Allen Varney posits that online distribution may be the technology that unshackles the chains that Wal-Mart has put on the content and creativity of the games industry. However, what most tech writers fail to recognize is the appalling lack of quality conduits linking consumers to the internet. Not to mention these connections cost far too much for the amount of bandwidth they provide. Cable, phone, and wireless networks in the US hold a stranglehold on the potential of the internet to become the marketing and retail juggernaut it so desperately wants to be, simply because we have failed miserabley in the construction of high quality, high speed networks. I still can't get a decent signal on my cellphone and I live in a metropolitan area that serves over 200,000 people.
I remember the promises of telcom companies, before the internet was even in the public conscience, that fiberoptic networks were just over the horizon and that they would connect you to the world, "at the speed of light." That was decades ago and I am still waiting. Thus, today, if consumers in the US want to connect to the internet they must pay their cable provider exorbinant sums of money each month (as I do) or run data over the old twisted pair network their phones use (DSL). Meanwhile, the fiberoptic network is still, "under construction."
Until the infastructure is there, the promise of the internet mega-boom that will revolutionize the retail world is nothing but a pipe dream. One that has already cost dot.com venture capitalists sizeable sums of money, when the dream failed to materialize into reality in the 1990's. Just ask yourself why the largest traditional retail chain in US history has come to fruition in the era of e-tailers?
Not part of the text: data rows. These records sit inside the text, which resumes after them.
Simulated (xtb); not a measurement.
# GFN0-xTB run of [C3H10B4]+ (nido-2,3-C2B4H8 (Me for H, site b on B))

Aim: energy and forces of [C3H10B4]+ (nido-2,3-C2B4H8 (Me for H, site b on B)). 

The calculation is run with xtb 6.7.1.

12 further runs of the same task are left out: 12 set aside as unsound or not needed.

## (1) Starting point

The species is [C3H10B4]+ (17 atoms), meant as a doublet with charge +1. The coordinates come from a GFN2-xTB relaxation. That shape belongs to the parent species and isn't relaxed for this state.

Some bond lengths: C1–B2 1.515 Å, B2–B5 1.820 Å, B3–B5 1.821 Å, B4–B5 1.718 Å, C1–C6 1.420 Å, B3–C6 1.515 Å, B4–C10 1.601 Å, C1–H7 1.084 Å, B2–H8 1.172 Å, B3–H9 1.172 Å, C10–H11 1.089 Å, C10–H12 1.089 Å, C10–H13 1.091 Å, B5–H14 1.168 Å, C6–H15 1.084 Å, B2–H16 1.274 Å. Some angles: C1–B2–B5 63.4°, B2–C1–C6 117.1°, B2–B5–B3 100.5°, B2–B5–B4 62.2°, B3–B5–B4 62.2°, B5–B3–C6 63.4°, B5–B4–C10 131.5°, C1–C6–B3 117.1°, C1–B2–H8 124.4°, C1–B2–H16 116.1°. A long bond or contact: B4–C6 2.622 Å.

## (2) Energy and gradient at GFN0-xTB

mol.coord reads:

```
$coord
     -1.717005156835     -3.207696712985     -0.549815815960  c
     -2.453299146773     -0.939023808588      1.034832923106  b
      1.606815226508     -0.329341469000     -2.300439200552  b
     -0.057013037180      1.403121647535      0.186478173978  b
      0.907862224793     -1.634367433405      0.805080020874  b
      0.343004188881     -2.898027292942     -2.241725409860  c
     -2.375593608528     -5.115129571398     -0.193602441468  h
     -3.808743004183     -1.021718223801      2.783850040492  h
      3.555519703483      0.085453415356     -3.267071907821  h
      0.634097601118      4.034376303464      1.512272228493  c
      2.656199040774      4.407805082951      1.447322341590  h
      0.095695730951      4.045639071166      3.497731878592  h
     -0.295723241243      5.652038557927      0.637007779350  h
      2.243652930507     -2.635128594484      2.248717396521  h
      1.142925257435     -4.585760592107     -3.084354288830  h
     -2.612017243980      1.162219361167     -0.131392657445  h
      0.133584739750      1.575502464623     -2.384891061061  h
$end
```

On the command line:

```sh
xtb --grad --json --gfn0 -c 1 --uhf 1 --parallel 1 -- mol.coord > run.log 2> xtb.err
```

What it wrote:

The potential is certainly there. We have the largest (in terms of capital) and most prized consumer base in the world. But if companies, game publishers included, want to distribute their products via the internet, they better push the communication and media companies to actually get some guys out there and build the networks, then offer access to consumers at an afforable price. The thing is, no one wants to pay for it and failing to do so will only result in slower-than-potential growth and moderate success. The Reign of King Wal-Mart will live on I'm afraid.